Re: [RFC 0/2] Add RISC-V cpu topology

Mark Rutland <mark.rutland@xxxxxxx> · Wed, 7 Nov 2018 12:06:46 +0000

On Wed, Nov 07, 2018 at 04:31:34AM +0200, Nick Kossifidis wrote:
> Mark and Sundeep thanks a lot for your feedback, I guess you convinced
> me that having a device tree binding for the scheduler is not a
> correct approach. It's not a device after all and I agree that the
> device tree shouldn't become an OS configuration file.

Good to hear.

> Regarding multiple levels of shared resources my point is that since
> cpu-map doesn't contain any information of what is shared among the
> cluster/core members it's not easy to do any further translation. Last
> time I checked the arm code that uses cpu-map, it only defines one
> domain for SMT, one for MC and then everything else is ignored. No
> matter how many clusters have been defined, anything above the core
> level is the same (and then I guess you started talking about adding
> "packages" on the representation side).

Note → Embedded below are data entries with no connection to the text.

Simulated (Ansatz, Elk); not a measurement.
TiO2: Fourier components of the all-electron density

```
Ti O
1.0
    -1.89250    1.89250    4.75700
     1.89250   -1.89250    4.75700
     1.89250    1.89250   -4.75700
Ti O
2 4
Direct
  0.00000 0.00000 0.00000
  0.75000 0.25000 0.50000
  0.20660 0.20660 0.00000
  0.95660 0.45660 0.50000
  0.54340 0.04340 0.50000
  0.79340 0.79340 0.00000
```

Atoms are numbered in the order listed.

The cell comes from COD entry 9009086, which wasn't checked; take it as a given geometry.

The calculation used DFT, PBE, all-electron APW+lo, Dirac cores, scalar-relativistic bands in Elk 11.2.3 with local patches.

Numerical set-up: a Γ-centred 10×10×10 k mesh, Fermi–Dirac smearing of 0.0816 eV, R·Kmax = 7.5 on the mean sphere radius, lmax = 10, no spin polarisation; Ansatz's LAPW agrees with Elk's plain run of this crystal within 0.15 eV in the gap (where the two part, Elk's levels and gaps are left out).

While cpu-map doesn't contain that information today, we can *add* that
information to the cpu-map binding if necessary.

> The reason I proposed to have a binding for the scheduler directly is
> not only because it's simpler and closer to what really happens in the
> code, it also makes more sense to me than the combination of cpu-map
> with all the related mappings e.g.  for numa or caches or power
> domains etc.
> 
> However you are right we could definitely augment cpu-map to include
> support for what I'm saying and clean things up, and since you are
> open about improving it here is a proposal that I hope you find
> interesting:
> 
> At first let's get rid of the <thread> nodes, they don't make sense:
> 
> thread0 {
>  cpu = <&CPU0>;
> };
> 
> A thread node can't have more than one cpu entry and any properties
> should be on the cpu node itself, so it doesn't / can't add any
> more information. We could just have an array of cpu nodes on the
> <core> node, it's much cleaner this way.
> 
> core0 {
>  members = <&CPU0>, <&CPU1>;
> };

Hold on. Rather than reinventing things from first principles, can we
please discuss what you want to *achieve*, i.e. what information you
need?

Having a node is not a significant cost, and there are reasons we may
want thread nodes. For example, it means that we can always refer to any
level of topology with a phandle, and we might want to describe
thread-affine devices in future.

There are a tonne of existing bindings that are ugly, but re-inventing
them for taste reasons alone is more costly to the ecosystem than simply
using the existing bindings. We avoid re-inventing bindings unless there
is a functional problem e.g. cases which they cannot possibly describe.

> Then let's allow the cluster and core nodes to accept attributes that are
> common for the cpus they contain. Right now this is considered invalid.
> 
> For power domains we have a generic binding described on
> Documentation/devicetree/bindings/power/power_domain.txt
> which basically says that we need to put power-domains = <power domain
> specifiers>
> attribute on each of the cpu nodes.

FWIW, given this is arguably topological, I'm not personally averse to
describing this in the cpu-map, if that actually gains us more than the
complexity require to support it.

Given we don't do this for device power domains, I suspect that it's
simpler to stick with the existing binding.

> The same happens with the capacity binding specified for arm on
> Documentation/devicetree/bindings/arm/cpu-capacity.txt
> which says we should add the capacity-dmips-mhz on each of the cpu nodes.

The cpu-map was intended to expose topological dtails, and this isn't
really a topological property. For example, Arm DynamIQ systems can have
heterogeneous CPUs within clusters.

I do not think it's worth moving this, tbh.

> The same also happens with the generic numa binding on
> Documentation/devicetree/bindings/numa.txt
> which says we should add the nuna-node-id on each of the cpu nodes.

Is there a strong gain from moving this?

[...]

> Finally from the examples above I'd like to stress out that the distinction
> between a cluster and a core doesn't make much sense and it also makes the
> representation more complicated. To begin with, how would you call the setup
> on HiFive Unleashed ? A cluster of 4 cores that share the same L3 cache ?

Not knowing much about the hardware, I can't really say.

I'm not sure I follow why the distinction between a cluster and a core
is non-sensical. A cluster is always a collection of cores.

A hart could be a core in its own right, or it could be a thread under a
core, which shares functional units with other harts within that core.

Arguably, we could have mandated that the topology always needed to
describe down to a thread, even if a core only had a single thread. That
ship has sailed, however.

Thanks,
Mark.